Microsoft Azure team has published a post-mortem on the widespread outage the cloud went through Wednesday that affected about 20 services in most availability zones around the world.
A configuration change meant to make Blob storage (Azure’s cloud storage service for unstructured data) perform better unexpectedly sent Blob front ends “into an infinite loop,” Jason Zander, a vice president of the Microsoft Azure team, wrote in a blog post. The front ends could not take on more traffic and caused problems for other services that used Blob.
The last major Azure outage happened in August, when services were interrupted completely in multiple regions, and issues persisted for more than 12 hours. Multiple regions went down earlier that month as well.
Problems during configuration changes are often cited as reasons for cloud outages. While companies do extensive tests of updates before they roll them out globally, they sometimes start behaving unpredictably when deployed at scale, as illustrated by the Azure outage.
In September, Facebook went down briefly after its engineers applied an infrastructure configuration change.

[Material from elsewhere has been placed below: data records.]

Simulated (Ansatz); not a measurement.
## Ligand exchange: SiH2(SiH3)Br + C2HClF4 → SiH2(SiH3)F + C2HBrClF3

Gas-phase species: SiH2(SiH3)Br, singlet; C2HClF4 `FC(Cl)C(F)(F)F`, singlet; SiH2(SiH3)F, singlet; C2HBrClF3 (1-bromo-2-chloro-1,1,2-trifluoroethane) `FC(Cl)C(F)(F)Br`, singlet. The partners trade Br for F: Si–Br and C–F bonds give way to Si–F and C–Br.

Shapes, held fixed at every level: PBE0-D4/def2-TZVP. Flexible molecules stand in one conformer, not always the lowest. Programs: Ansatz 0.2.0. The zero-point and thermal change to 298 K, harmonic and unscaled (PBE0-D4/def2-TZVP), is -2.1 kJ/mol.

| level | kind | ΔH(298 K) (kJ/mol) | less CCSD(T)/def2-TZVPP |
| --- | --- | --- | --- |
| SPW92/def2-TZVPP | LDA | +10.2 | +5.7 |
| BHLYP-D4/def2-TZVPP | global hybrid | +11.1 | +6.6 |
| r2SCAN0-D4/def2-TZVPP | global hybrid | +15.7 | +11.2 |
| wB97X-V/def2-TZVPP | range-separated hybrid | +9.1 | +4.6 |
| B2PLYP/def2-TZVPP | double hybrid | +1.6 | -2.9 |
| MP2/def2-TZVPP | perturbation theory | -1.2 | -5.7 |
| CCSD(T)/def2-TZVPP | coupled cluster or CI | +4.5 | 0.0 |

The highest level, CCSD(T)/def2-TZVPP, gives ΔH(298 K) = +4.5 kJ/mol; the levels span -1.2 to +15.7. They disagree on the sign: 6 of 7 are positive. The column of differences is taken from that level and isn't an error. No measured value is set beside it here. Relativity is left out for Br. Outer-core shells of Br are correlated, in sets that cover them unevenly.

As a result of Tuesday’s Blob bug, Azure services were interrupted in six availability zones in the U.S., two in Europe, and four in Asia. Affected services included everything from Azure Storage to virtual machines, backup, machine learning, and HDInsights, Microsoft’s cloud-based Hadoop distribution.
The Azure team’s standard protocol dictates that changes are applied in small batches, but this update was made quickly across most regions, which Zander described as an “operational error.”
The bug showed itself during an upgrade that was supposed to improve performance of the storage service. The team had been testing the upgrade on some production clusters in the weeks running up to the mass deployment, but the issue did not surface during testing, Zander wrote.
Once the issue was discovered, the team rolled the update back, but storage frontends needed to be restarted. Performance issues persisted for close to 11 hours on Wednesday.
Because the outage had such a wide-ranging impact on the Azure infrastructure, the team could not communicate with its users through the cloud’s Service Health Dashboard, resorting to Twitter and other social media instead.
Zander outlined four steps his team would take to prevent a repeat occurrence of such incidents:
- Ensure that the deployment tools enforce the standard protocol of applying production changes in incremental batches is always followed.
- Improve the recovery methods to minimize the time to recovery.
- Fix the infinite loop bug in the CPU reduction improvement from the Blob Front-Ends before it is rolled out into production.
- Improve Service Health Dashboard Infrastructure and protocols.